[Python-ideas] NAN handling in the statistics module

Wed Jan 9 01:11:28 EST 2019

[David Mertz <mertz at gnosis.cx>]
> I think consistent NaN-poisoning would be excellent behavior.  It will
> always make sense for median (and its variants).
>
>> >>> statistics.mode([2, 2, nan, nan, nan])
>> nan
>> >>> statistics.mode([2, 2, inf - inf, inf - inf, inf - inf])
>> 2
>
>
> But in the mode case, I'm not sure we should ALWAYS treat a NaN as
> poisoning the result.

I am:  I thought about the following but didn't write about it because
it's too strained to be of actual sane use ;-)

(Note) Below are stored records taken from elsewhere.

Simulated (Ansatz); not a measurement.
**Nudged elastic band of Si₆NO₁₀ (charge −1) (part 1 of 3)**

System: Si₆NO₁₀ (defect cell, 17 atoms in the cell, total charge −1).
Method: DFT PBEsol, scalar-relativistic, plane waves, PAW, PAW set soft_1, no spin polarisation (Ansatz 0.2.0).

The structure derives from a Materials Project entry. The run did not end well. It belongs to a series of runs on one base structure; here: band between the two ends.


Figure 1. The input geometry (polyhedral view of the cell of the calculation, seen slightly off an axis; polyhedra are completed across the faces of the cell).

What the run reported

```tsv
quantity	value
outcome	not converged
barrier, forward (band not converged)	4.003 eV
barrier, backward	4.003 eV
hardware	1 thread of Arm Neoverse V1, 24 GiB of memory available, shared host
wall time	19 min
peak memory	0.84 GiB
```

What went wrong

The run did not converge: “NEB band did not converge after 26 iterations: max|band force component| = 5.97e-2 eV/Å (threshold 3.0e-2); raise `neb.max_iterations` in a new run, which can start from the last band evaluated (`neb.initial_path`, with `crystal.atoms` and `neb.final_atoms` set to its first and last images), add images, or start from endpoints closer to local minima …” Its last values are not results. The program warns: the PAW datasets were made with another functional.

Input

>  If NaN means "missing value" then sometimes it could change things,
>?and we shouldn't guess.  But what if it cannot?
>
>     >>> statistics.mode([9, 9, 9, 9, nan1, nan2, nan3])
>
> No matter what missing value we take those nans to maybe-possibly represent, 9
> is still the most common element.  This is only true when the most common thing
> occurs at least as often as the 2nd most common thing PLUS the number
> of all NaNs.  But in that case, 9 really is the mode.

See "too strained" above.

It's equally true that, e.g., the _median_ of your list above:

    [9, 9, 9, 9, nan1, nan2, nan3]

is also 9 regardless of what values are plugged in for the nans.  That
may be easier to realize at first with a simpler list, like

    [5, 5, nan]

It sounds essentially useless to me, just theoretically possible to
make a mess of implementations to cater to.

"The right" (obvious, unsurprising, useful, easy to implement, easy to
understand) non-exceptional behavior in the presence of NaNs is to
pretend they weren't in the list to begin with.  But I'd rather
;people ask for that _if_ that's what they want.